About the OpenCL backend¶
This is a brief document/note about the OpenCL backend.
OpenCL standard version¶
Currently the backend only requires and uses the features provided by OpenCL 1.2. But OpenCL 2.0 support is planned.
Program caching¶
The OpenCL backend caches programs automatoically. If a program cast
already exists in the kernel manager. Asking it to compile another version of cast
does nothing. Set the force_override
flag to force a compilation and override.
Local Memory¶
Due to how HTM work - being very memory bangwidth hungry and the input SDR is relativelly small. The OpenCL backend tries to stores data in the GPU’s local(on-chip) memory so more bandwidth can be used for fetching synapse.

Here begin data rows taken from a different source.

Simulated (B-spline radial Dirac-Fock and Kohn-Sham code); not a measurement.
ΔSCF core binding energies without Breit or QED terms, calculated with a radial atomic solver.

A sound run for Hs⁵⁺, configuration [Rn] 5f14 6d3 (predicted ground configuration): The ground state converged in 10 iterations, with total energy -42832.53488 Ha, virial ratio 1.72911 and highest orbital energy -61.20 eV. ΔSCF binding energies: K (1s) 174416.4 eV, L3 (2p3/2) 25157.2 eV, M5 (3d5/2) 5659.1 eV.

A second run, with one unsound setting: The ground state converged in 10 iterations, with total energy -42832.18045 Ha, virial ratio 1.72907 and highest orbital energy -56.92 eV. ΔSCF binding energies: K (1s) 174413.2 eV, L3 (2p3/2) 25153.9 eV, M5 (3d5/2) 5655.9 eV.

However this also poses limitations. Since the input Tensor is copied into the local memory. The size of the input Tensor cannot exceed the size of local memory (48KB on NVIDIA cards and 64KB on AMD cards). If larger inputs are encountered, Etaler simply switches to a version not using local memory. Also some GPUs - all of them are mobile GPUs - don’t have such local memory and is emulated using global memroy. Etaler uses kernels without local memory optimization.
Global inhibition¶
Currently finding the top-k values are done by a quick counting based scanning methoud. Performed by a single work group and stores it’s counters in Local Memory. This is fast and accurate as long as the size of the input array is small (the max value is less then the size of the counter). Thus another algorithm might be needed for big arrays.
OpenCL kenrel distribution¶
The OpenCL backend searchs for the kernels it needs in the following paths: ./kernels/
, ../kernels/
, /usr/local/share/Etaler/kernels
and /usr/share/Etaler/kernels/
. If the file is found, then it is read and cached in memory. If not, an exception is raised.
The kernel files are installed when installing the library.
If you have your kernels stored at a different location. You can set the ETALER_KERNEL_PATH
enviroment variable to make your path avavliable.
JIT compiling views¶
The OpenCL backend generates the OpenCL kernels to copy/write to Tensor views at runtime. Thus copying from a view might be slow. It the problem turns out to be too bug a problem. It will be cchanged.
NVIDIA’s OpenCL implementation¶
NVIDIA’s OpenCL implementation can crash without notifing the user. (kerenl can crash without abort, generating error code at the wrong places, etc…). Use POCL’s CUDA backend for varification that the kernel is running correctly.
program name mangling¶
Since the OpenCL backend tracks programes using a key. Name mangling (in Etaler’s case, appending the hash of the compiler argumnents to the end of the key) is required to support multiple versions of the same program (with different -D
defines, etc…).
RPi VC4CL Support¶
VC4CL is not suported for now. The limitation of VC4CL only supporting up to 12 PE per work group is not taken into account in the OpenCL backend. (And VC4 uses global memory to emulate local memory, it is going to be slow),
Altera AOCL / Xiinx SDAccel support¶
FPGA based OpenCL although interaseting, are not supported now due to the lack of a API callable compiler.